Forex Major Currencies Outlook (July 28, 2017)
The US dollar bounced back from its FOMC tumble when some medium-tier reports beat expectations. Headline durable goods orders jumped 6.5% versus the projected 3.5% increase while core durable goods was slightly weaker at 0.2% versus 0.4%. The goods trade balance showed a narrower deficit to indicate stronger export activity and a positive contribution to GDP. The advance GDP reading is due later today and a 2.5% expansion is eyed, stronger than the previous 1.4% growth figure.
Economic data from the euro zone turned out slightly weaker than expected, keeping ECB tapering expectations in play. The German GfK consumer climate index climbed from 10.6 to 10.8, higher than the projected rise to 10.7, while the Spanish unemployment rate improved from 18.8% to 17.2%. French flash GDP, German preliminary CPI, Spanish flash CPI and GDP are all lined up today.
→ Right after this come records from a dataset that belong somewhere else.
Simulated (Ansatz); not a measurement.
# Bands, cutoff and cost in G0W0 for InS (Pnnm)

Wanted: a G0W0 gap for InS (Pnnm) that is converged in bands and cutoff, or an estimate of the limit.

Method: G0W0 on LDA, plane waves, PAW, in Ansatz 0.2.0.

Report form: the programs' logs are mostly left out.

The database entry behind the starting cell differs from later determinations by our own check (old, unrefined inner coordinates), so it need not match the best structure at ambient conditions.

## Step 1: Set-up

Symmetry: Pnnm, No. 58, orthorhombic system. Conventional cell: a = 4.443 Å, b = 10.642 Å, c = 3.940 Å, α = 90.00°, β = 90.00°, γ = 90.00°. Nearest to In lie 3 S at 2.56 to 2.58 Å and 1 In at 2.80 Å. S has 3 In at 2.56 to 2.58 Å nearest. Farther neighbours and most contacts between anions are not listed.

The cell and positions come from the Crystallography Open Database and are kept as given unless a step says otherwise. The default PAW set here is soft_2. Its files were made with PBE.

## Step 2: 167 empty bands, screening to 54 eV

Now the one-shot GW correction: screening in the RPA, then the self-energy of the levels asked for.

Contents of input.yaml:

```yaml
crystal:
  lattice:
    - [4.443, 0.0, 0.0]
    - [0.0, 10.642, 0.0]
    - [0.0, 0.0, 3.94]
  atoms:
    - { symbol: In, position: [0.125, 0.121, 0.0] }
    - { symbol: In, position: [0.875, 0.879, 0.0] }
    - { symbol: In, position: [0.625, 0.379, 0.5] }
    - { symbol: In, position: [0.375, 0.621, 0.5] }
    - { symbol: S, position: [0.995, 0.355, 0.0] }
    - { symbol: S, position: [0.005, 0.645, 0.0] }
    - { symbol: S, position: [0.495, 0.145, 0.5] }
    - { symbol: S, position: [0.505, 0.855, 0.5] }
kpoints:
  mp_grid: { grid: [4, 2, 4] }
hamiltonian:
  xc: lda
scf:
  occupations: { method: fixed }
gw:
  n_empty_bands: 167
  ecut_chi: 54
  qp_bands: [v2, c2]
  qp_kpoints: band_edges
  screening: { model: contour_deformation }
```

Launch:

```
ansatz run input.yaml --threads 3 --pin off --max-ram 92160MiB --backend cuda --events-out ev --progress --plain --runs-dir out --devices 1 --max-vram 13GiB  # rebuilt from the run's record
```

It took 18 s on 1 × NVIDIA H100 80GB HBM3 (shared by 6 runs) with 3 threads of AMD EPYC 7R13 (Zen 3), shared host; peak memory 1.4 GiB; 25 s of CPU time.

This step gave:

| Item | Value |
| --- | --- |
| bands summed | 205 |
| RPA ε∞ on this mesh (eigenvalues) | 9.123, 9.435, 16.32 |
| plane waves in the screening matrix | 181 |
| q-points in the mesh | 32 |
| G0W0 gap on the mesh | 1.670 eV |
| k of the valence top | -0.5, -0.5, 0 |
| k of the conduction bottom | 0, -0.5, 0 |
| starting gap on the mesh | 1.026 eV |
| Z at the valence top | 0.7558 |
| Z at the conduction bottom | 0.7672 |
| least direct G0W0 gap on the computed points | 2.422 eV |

The UK printed mixed economic reports, with the CBI realized sales index climbing from 12 to 22 instead of dipping to 10 and the GfK consumer confidence index slipping from -10 to -12 instead of improving to -11. There are no reports due from the UK economy today so the pound could take its cue from market sentiment and Brexit updates.
The franc had a mixed run as it reacted mostly to currency-specific events but it was mostly lower on potential SNB intervention. The KOF economic barometer is up for release today and a rise from 105.5 to 105.9 is expected, possibly renewing some support for the Swiss currency.
The Japanese yen gave up some ground as dollar demand returned in anticipation of an upbeat advance GDP reading. Earlier today, data from Japan turned out mostly stronger than expected, renewing support for the currency. National core CPI posted a 0.4% gain as expected while the Tokyo core CPI rose by 0.2% versus the estimated 0.1% uptick. The unemployment rate improved from 3.1% to 2.8% and household spending rebounded by 2.3%. Retail sales, however, fell short at a 2.1% year-over-year gain.
Commodity Currencies (AUD, NZD, CAD)
The comdolls struggled to hold on to their recent gains as a bit of risk aversion and profit-taking materialized. Australian import prices dropped 0.1% instead of posting the projected 0.7% gain in Q2. The Loonie was also bogged down by talks of how the Canadian government wasn’t too pleased about the BOC hike. The Canadian monthly GDP is due next and another 0.2% uptick is eyed.